Wednesday, 8 April 2009

How to make £100 into £1,000...

Quantitative easing (QE) is a subject that has been must discussed but also much misunderstood in the media and believe it or not lots of people have actually asked me to explain exactly what it is, why the Bank of England is doing it and how will it help!

So here goes….

QE is basically the creation of money out of thin air. In the UK only the Bank of England has the authority to “make” money, but the government could give itself the right to and in fact it did so in world war one. It can take the form of actually printing notes, but notes are only a small part of the money supply so QE involves the Bank creating electronic money.

You may think that the Bank of England controls the money supply but this isn’t really true. In fact the banking system creates money through a process called the “money multiplier”. It works like this: if you deposit £100 in a bank account, the bank then has £100 to lend. When it lends, the £100 will deposited in the borrower’s or someone else’s bank account, giving that bank £100 it can lend and so on and so on.

The only break in this money roundabout is the bank’s need to maintain cash, because at any given time their depositors may want their money back. Most countries have regulation to maintain a minimum cash reserve and in the UK it is governed by the FSA’s liquidity requirements. In the US the limit is 10%, which means a £100 deposit can become a £90 loan, this £90 deposit then can become an £81 loan etc. etc.

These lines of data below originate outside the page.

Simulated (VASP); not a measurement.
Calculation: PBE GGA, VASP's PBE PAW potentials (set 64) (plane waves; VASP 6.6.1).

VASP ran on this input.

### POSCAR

Therefore in a strong economic climate electronic money is effectively created in bucket loads through normal bank lending activity, but as at today, lending has been reduced and banks, businesses and individuals are looking to pay down debts; which in turn has the effect of shrinking money supply.

QE is therefore all about increasing the level of money (bank deposits) in the economy and whilst not directly designed to increase lending, higher levels of deposits give banks the opportunity to lend more. There are a number of ways to implement QE, but the simplest and chosen route of the BOE is to buy assets from the non-bank private sector with cash it has “made”, such as gilts and some commercial bonds. This increases bank deposits and will stimulate lending if the bank chooses to lend the money.

The primary objective of QE is counter the recession, but to boost the economy it needs to increase spending on goods and services. For this to happen, the additional bank deposits need to provide additional comfort for the banks and in turn increase their lending activity and ease pressure on the inter-bank funding markets. However there are risks, if the banks don’t lend or demand to borrow does not materialise, and people’s primary focus remains to reduce debt, it will be some time before spending increases and therefore boost the overall economy. On the flip side, the additional money supply could over-stimulate spending and drive inflation upwards.

I have no doubt that the BOE will use it wisely, and if needed, reverse it once it has done its’ job and I personally think the risks of upwardly inflation spiralling out of control are minimal. But for the sake of jobs, savers and so much industry that revolves around the principle asset of the home in this country, I hope it has the desired effect.